DATA STORIES | RECOMMENDATION SYSTEM | KNIME ANALYTICS PLATFORM

Product recommendation for Huimitu e-commerce using Association Rule with KNIME

An end-to-end solution for a Uni project: from an e-commerce design to a recommendation engine in production

Do Vuong Phuc
Low Code for Data Science

--

What is Huimitu?

Huimitu is a bakery e-commerce shop developed by me & my team as a university project. The requirement of the project was to build an e-commerce website using popular frameworks (e.g. ReactJS, ExpressJS) instead of using the product-ready platform like Wordpress.

Huimitu webview.

The cool thing is that I have suggested that my team apply KNIME — a free, open-source and low-code platform for data science — to implement the related product recommendation feature.

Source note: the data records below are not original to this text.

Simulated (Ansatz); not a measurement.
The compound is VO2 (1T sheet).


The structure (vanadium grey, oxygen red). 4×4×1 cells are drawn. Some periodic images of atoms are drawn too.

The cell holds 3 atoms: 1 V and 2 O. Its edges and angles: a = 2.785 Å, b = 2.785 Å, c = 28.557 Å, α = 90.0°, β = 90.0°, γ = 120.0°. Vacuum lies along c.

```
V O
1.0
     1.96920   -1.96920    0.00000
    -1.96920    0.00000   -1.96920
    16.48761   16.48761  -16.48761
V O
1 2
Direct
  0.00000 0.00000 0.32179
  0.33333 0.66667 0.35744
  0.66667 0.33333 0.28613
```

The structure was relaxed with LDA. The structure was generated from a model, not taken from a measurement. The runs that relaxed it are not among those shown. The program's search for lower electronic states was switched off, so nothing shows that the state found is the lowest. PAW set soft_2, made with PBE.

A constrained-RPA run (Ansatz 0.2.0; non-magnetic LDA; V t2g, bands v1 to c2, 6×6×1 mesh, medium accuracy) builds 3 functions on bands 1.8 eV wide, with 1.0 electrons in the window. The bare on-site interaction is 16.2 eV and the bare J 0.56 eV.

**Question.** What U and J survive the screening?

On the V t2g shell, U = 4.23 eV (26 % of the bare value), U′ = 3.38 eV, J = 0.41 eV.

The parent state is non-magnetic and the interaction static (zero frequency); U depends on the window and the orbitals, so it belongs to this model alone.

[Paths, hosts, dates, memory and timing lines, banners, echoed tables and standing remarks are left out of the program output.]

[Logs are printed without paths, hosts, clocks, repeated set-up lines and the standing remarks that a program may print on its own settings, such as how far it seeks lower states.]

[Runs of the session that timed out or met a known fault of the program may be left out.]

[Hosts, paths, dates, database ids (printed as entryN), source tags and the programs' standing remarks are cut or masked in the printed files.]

Let’s dive into how we leveraged KNIME to do that!

Use cases

In this section, we will summarize the specification which relates to our recommendation system only. Roughly speaking, we have:

  • Product: with basic information like name and description. Also each product may have variants (e.g. color, size) with different prices.
  • Cart: a single user obviously has one cart, which can contain many products (variants) with their corresponding amount and price.
  • Order: After the cart has been checked-out, it will become the order. Because the information of the product (e.g. price, discount) will change overtime, so the order must store all the information at the check-out time. After the order has been check-out, we also need to track its status (PENDING, SHIPPING, CANCEL, SUCCESS, REFUND).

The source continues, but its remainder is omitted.